Productive efficiency is achieved when, given the available inputs and technology, it is impossible to produce more of one good without decreasing the quantity that is produced of another good. All combinations of the two goods on a PPF achieve productive efficiency—e.g., points A, B, C, D and F. If society moves from any one of these combinations to another, either healthcare increases and education decreases or vice versa.

A combination that is inside the production possibilities frontier is productively inefficient and wasteful because it is possible to produce more of one good without decreasing the amount of the other (or, it may be possible to produce more of both). For example, point R is productively inefficient because it is possible to either (1) increase the amount of healthcare produced without decreasing the amount of education (at point B), or (2) increase the amount of education without decreasing the amount of healthcare (at point D), or (3) increase the amounts of both (at point C).

Allocative efficiency is achieved when the combination being produced is the combination that society most desires.

Why society must choose

Every society faces the problem of scarcity. Limited resources will always conflict with unlimited needs and wants. But there are two situations that allow societies to expand the consumption of all goods. First, if a society discovers that it has not achieved productive efficiency, it can shift production of some or all goods to the production possibilities frontier. This will provide it with more of some or all goods.

Second, when resources grow over a period of years (e.g., the amount of labor and capital increases), the production possibilities frontier for a society will tend to shift outward and society will be able to have more of all goods.

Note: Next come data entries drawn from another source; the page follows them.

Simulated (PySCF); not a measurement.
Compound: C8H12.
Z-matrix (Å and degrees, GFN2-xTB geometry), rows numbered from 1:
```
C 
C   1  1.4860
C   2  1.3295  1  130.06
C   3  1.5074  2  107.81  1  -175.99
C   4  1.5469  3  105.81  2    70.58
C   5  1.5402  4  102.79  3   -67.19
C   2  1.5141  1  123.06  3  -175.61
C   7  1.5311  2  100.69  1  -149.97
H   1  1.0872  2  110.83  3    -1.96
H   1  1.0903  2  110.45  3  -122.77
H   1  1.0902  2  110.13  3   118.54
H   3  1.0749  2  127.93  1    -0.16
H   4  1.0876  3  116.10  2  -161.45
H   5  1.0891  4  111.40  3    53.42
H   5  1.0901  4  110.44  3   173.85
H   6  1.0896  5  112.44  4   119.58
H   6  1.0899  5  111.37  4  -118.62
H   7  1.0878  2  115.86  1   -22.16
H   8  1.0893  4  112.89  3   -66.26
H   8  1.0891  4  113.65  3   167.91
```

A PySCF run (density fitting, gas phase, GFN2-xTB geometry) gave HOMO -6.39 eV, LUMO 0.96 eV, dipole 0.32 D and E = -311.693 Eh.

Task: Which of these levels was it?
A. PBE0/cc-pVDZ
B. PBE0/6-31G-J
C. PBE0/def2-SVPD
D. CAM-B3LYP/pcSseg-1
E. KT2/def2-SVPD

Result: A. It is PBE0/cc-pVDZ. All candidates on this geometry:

Both of these, however, take time to discover and implement, and so the increases to production happen only gradually. Thus, in the present, a society must make tradeoffs. For government, this process often involves trying to identify where additional spending could do the most good and where reductions in spending would do the least harm. At the individual and firm level, the market economy coordinates a process in which firms seek to produce goods and services in the quantity, quality, and price that people want. However, for both the government and the market economy in the short term, increases in production of one good typically mean offsetting decreases somewhere else in the economy.